When Abraham Lincoln gave his address amid these graves and flags, he did not believe that his words would enter the fabric of American democracy for eternity.
A thousand days earlier, as the country stood on the threshold of civil war, President-elect Lincoln had boarded the inaugural train and wound his way toward the nation’s capitol. In accepting the presidency, Lincoln inherited a nation divided.
From the first, Lincoln’s paramount goal was to preserve the greater Union, to unite this country forever under one flag. In city after city, as he made his way to Washington, Lincoln addressed throngs of onlookers eager to catch a glimpse of their new leader. His message remained consistent – one nation, one people, one law.
Standing on the platform in Buffalo, flanked by two American flags, Lincoln grasped one and said: “I hold here in my hand the flag staff of the Union. Will you, my countrymen, stand by me so long as I stand by it?"
The energy in the crowd was electric and in those final hours before his Presidency began, standing under the American flag, Lincoln sealed his vow to unify and preserve this “new nation, conceived in Liberty, and dedicated to the proposition that all men are created equal.”
Even he could not have imagined the sacrifice that would be required to keep his promise. The power of this military neophyte to wage war to ensure peace can be explained by four tenets of leadership.
First, Lincoln was clear and confident in his belief that all should live free of tyranny, terrorism and tumult. Though he abhorred war, when Lincoln realized that the nation could not endure half slave and half free, he did not equivocate or timidly talk of surrender. Rather, he committed all resources – political, economic, and human – to the complete eradication of inequity.
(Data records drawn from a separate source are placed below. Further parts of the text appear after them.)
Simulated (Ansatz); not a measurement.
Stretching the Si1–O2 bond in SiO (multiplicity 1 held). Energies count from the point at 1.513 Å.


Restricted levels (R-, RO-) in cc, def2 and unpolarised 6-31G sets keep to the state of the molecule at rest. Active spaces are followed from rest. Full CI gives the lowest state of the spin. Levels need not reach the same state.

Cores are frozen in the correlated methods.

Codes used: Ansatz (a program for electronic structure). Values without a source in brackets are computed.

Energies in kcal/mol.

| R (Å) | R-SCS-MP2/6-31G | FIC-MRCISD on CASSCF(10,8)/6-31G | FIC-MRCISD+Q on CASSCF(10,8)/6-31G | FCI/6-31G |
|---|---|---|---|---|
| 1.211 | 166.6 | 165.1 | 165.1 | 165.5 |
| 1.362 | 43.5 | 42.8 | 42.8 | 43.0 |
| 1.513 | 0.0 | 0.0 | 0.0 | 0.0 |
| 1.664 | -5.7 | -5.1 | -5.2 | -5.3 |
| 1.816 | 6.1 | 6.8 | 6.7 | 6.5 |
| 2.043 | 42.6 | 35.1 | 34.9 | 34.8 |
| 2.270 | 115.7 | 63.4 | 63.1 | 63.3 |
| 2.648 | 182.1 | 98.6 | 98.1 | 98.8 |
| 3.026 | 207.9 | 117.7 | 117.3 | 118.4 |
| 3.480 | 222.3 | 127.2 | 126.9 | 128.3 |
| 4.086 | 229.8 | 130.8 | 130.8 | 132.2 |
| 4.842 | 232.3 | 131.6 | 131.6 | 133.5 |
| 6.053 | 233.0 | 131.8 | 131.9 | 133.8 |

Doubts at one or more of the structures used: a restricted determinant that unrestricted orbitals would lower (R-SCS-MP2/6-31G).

Second, Lincoln held true to his principles, remaining steadfast even in the face of criticism. In the eighty days that elapsed between Lincoln’s April 1861 call for troops, marking the beginning of the Civil War, and the official convening of Congress in special session on July 4, Lincoln performed a series of crucial acts by sheer assumption of presidential power.
Without Congressional approval, Lincoln increased the size of the army and navy, expended funds for the purchase of weapons, instituted a blockade – an act of war - and suspended the precious writ of habeas corpus.
For all of these actions, especially suspension of the writ, Lincoln was criticized, and is criticized still, for taking what were considered “extra-constitutional measures.” Lincoln never denied that he had stretched his Presidential power but “these measures,” as he declared, “whether strictly legal or not, were ventured upon, under what appeared to be a popular demand, and a public necessity.” And in the end, his critics notwithstanding, Lincoln is ranked this country’s best leader despite his broad definition of executive power.
Third, Lincoln valued nobility, honor and character in himself and in others. He defined this element of his leadership philosophy in one beautiful sentence: “I desire so to conduct the affairs of this administration that if at the end, when I come to lay down the reins of power, I have lost every other friend on earth, I shall at least have one friend left, and that friend shall be down inside me.”
Fourth and finally, he thrived in the midst of a noble crusade – a focused pursuit of justice. Lincoln knew that the distinction between law and justice is not merely a matter of semantics. Law is an assemblage of rules developed from court opinions or enactments of the legislature; justice is based on the integral relationship between the people and these rules.
One hundred and forty one years later, we, the nation of Lincoln’s vision, remain blessed by the courage, valor and justice reflected in the colors of our national flag he saved for us. Except for a few more stars, it is the same flag the Marines raised at Iwo Jima in 1945, an image that gave people all over the world hope and inspiration in the midst of such inhumanity. It is the same flag Neil Armstrong and Buzz Aldrin planted on the moon in 1969. It is the same flag that firemen hoisted amidst the rubble of the World Trade Center in 2001.
The course of American history has been, and continues to be, shaped in the shadow of this powerful national symbol. And it is in its shadow that we find its greatest legacy – its people –free to speak, free to protest, free to choose.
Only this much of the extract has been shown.